Will “programmed logic” (that is, GPUs and deep learning accelerators) give way to “hard-wired logic” in artificial intelligence applications? Taalas, a startup recently emerged from stealth, has no doubt about that (see the news below). Meanwhile, programmed logic keeps advancing – with Cerebras doubling down on its wafer-scale approach and launching a four trillion transistor chip. Other news this week, besides Taalas, contribute to the feeling that the end of geometrical scaling won’t stop IT advancements. That includes chiplet-based solutions, of course, but also new transistor types.
Hard-wired AI models promise a 1000x improvement in computational power and efficiency
Toronto-based Taalas has recently exited stealth mode and raised $50 million dollars over two rounds of funding led by Pierre Lamond and Quiet Capital. The company’s mission is to develop an automated flow for rapidly implementing all types of deep learning models (transformers, SSMs, diffusers, MoEs, etc.) in silicon. According to the company, proprietary innovations enable one of its chips to hold an entire large AI model without requiring external memory. Taalas claims that the efficiency of hard-wired computation enables a single chip to outperform a small GPU-based data center, opening the way to a 1000x improvement in the cost of AI. “The path forward is to realize that we should not be simulating intelligence on general purpose computers, but casting intelligence directly into silicon. Implementing deep learning models in silicon is the straightest path to sustainable AI,” said Ljubisa Bajic, Taalas’ CEO. Prior to co-founding Taalas, Bajic founded Tenstorrent in 2016.
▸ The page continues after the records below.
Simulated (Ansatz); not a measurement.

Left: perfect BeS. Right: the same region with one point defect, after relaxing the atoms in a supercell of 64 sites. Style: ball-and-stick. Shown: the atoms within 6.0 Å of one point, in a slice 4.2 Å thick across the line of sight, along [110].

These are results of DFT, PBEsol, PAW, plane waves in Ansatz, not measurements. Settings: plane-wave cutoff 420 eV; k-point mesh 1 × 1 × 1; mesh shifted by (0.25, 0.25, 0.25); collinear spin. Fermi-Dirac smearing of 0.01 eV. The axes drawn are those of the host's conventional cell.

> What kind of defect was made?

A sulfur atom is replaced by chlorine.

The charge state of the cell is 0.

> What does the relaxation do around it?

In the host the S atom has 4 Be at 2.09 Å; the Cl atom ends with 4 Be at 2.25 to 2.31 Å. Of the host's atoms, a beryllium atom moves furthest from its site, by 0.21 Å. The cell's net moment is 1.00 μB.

Intel outlines a UCIe-3D solution
In a paper recently published on Nature Electronics, a team of Intel researchers propose a solution for using the UCIe standard in the three-dimensional integration of chiplets. According to the authors, their architectural approach provides power, performance and reliability characteristics approaching or exceeding that of a monolithic system-on-chip design as the bump pitch approaches 1 µm. Research findings include that – contrary to trends seen in traditional signalling interfaces – the most power-efficient performance for these architectures can be achieved by reducing the frequency as the bump pitch goes down. The Intel vision is that two chiplets will connect using multiple independent modules, with each UCIe-3D PHY directly controlled by the Network-on-Chip controller. To realize this vision, the authors anticipate challenges in the areas of cooling, power delivery and reliability. Advances in electronic design automation will be necessary, too.